Doug Masson sort of summed up the Indiana General Assembly’s current legislative session when he posted “Indiana should change our slogan from “Honest to Goodness, Indiana!” to “Not so fast, Mississippi!”
Our lawmakers are back in session: engaging in childish vendettas against the lone Democrat who won statewide office, ignoring environmentalists and family farmers who oppose creating a constitutional right to use “effective” farming techniques (aka a “right to pollute” measure desired by the big corporate farms), advancing a “religious” right to refuse service to LGBT customers, exempting charter and voucher schools from ISTEP….the embarrassing list goes on. And on.
Granted, Mississippi has a definite head start. One recent bit of news from the state that keeps “Hoosier” from meaning “bottom of the barrel”: a Justice Court judge in that state has just been accused of striking a mentally challenged young man and yelling, “Run, n—–, run.” (And yes, the elided word is just what you think it is.)
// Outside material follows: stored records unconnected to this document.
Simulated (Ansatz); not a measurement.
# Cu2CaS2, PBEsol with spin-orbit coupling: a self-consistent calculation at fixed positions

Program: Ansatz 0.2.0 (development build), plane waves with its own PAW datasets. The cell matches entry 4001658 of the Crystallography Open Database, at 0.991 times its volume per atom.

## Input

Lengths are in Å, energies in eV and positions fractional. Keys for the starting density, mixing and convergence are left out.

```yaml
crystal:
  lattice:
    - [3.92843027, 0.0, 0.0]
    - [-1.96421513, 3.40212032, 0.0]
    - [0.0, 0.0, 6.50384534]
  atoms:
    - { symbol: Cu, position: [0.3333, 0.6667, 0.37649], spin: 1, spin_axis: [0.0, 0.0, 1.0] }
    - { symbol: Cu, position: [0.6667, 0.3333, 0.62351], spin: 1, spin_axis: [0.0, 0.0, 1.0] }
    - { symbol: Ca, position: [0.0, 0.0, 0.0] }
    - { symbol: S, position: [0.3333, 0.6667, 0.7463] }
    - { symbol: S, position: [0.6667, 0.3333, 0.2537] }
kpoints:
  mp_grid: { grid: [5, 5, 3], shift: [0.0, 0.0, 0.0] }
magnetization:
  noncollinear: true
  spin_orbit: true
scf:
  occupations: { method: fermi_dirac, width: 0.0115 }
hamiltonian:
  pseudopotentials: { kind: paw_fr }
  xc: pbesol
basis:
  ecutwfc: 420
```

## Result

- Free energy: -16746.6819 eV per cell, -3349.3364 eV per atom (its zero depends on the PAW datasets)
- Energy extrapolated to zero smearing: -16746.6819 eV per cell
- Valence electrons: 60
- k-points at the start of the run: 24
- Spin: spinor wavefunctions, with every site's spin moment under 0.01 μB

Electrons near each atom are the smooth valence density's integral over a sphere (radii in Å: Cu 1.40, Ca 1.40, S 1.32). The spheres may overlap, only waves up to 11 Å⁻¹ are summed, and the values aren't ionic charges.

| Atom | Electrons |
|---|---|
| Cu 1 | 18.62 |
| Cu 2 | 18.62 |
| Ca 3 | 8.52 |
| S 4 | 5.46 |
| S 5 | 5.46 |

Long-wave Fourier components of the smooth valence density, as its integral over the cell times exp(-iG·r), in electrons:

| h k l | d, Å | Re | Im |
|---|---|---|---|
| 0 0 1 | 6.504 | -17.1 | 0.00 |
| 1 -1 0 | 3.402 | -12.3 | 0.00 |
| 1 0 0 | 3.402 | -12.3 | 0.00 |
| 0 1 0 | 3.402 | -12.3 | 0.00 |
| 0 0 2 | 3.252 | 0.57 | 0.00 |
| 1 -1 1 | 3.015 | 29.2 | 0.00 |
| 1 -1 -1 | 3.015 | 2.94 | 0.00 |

Reading about that incident was appalling enough, but as I read further, I discovered that in Mississippi, the only requirement to be elected judge of a Justice Court is a high school diploma. (There are those in the Indiana legislature who share Mississippi’s contempt for education, although we haven’t taken it quite that far. Yet.) After taking office, the judges are required to take up to six hours of training a year.
Six whole hours. Every year. That should compensate for the lack of college or law school.
It may seem that Mississippi has a lock on the batshit crazy medal–but back home in Indiana, we’re barely at the midpoint of a long legislative session. Don’t count Indiana out.